Bitcoin-to-Gold Site|Accused of Fraud

     CHICAGO (CN) – The website made millions of dollars by offering to sell gold for bitcoins, but failing to ship the gold, according to a federal class action.
     Lead plaintiff Yazan Hussein sued Coinabul and its CEO Jason Shore on July 25.
     “Defendants run an online marketplace called ‘Coinabul’ where consumers may exchange ‘bitcoins’ – a new form of digital currency – for physical denominations of silver or gold. Unfortunately, rather then delivering the metals promised to their customers, defendants chose to capitalize on the lack of effective regulatory oversight in this burgeoning industry, and instead defrauded their customers out of millions of dollars worth of bitcoins,” the lawsuit states.
     Bitcoin is a digital currency, not issued or regulated by any government, that can be traded or used to purchase goods or services anonymously.
     Coinabul claimed to be the “World’s first Bitcoin-to-Gold resource available to the Bitcoin marketplace.” It is a Wyoming LLC, allegedly based in Cheyenne, but actually is operated from California, without being registered to do business there, according to the lawsuit. Shore lives in California.
     “Unfortunately, while defendants continued to readily accept Bitcoin from consumers, defendants stopped shipping the promised gold or silver in return. As a result, defendants unlawfully misappropriated millions of dollars worth of their customers’ bitcoins,” according to the complaint.
     Unlike credit card transactions, bitcoin transactions are anonymous. They are final, and cannot be reversed.
     Coinabul stopped honoring its sales in June 2013, but continued accepting Bitcoins, even when it had no metal in its inventory, until April 2014, the complaint states.
     Hussein claims he transferred 1,644.54 bitcoins to Coinabul last year, but did not receive the gold he ordered, even after he provided the company with his personal information, including his Social Security number, which Coinabul claimed it needed to comply with money laundering laws.

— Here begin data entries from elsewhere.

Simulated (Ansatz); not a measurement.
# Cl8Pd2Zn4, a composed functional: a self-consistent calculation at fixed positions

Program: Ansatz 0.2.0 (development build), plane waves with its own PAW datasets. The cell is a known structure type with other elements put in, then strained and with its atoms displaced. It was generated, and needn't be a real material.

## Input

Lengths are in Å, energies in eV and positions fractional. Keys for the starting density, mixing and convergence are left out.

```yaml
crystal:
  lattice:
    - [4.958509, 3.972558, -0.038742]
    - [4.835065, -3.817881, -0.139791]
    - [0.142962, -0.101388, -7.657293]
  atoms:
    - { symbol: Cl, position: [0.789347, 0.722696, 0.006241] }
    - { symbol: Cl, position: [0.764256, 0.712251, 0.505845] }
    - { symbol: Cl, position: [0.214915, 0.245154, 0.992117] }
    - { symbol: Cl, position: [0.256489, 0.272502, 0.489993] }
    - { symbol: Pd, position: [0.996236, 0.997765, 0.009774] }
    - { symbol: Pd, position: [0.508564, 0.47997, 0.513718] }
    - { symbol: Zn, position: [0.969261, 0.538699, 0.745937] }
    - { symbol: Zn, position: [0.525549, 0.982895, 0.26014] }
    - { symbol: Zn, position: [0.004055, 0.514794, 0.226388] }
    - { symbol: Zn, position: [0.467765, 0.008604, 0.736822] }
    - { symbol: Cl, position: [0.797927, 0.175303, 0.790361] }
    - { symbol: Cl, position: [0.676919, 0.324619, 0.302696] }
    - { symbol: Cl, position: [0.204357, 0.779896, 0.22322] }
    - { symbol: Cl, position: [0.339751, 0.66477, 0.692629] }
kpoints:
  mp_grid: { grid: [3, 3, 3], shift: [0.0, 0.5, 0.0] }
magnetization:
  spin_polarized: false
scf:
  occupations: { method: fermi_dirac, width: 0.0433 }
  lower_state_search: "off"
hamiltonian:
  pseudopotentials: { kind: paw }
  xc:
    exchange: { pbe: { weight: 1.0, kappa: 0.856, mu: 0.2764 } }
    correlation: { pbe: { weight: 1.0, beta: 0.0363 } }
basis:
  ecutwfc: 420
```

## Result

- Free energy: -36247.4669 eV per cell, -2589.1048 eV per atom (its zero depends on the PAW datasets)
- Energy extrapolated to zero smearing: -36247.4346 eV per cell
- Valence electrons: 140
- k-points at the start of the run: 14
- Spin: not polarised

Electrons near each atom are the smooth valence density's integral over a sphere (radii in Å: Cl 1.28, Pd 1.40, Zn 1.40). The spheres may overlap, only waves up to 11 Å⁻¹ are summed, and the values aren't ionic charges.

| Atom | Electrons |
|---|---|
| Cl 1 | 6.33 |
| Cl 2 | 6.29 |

     Two major Bitcoin exchanges collapsed in February this year, leading some commentators to speculate that the currency would not survive.
     The price of the crypto-currency is highly volatile, and topped $1,000 in November 2013. It’s now at about $590.
     Hussein seeks class certification, restitution, rescission, and damages for fraud unjust enrichment and breach of contract.
     He is represented by Benjamin Thomassen with Edelson PC in Chicago.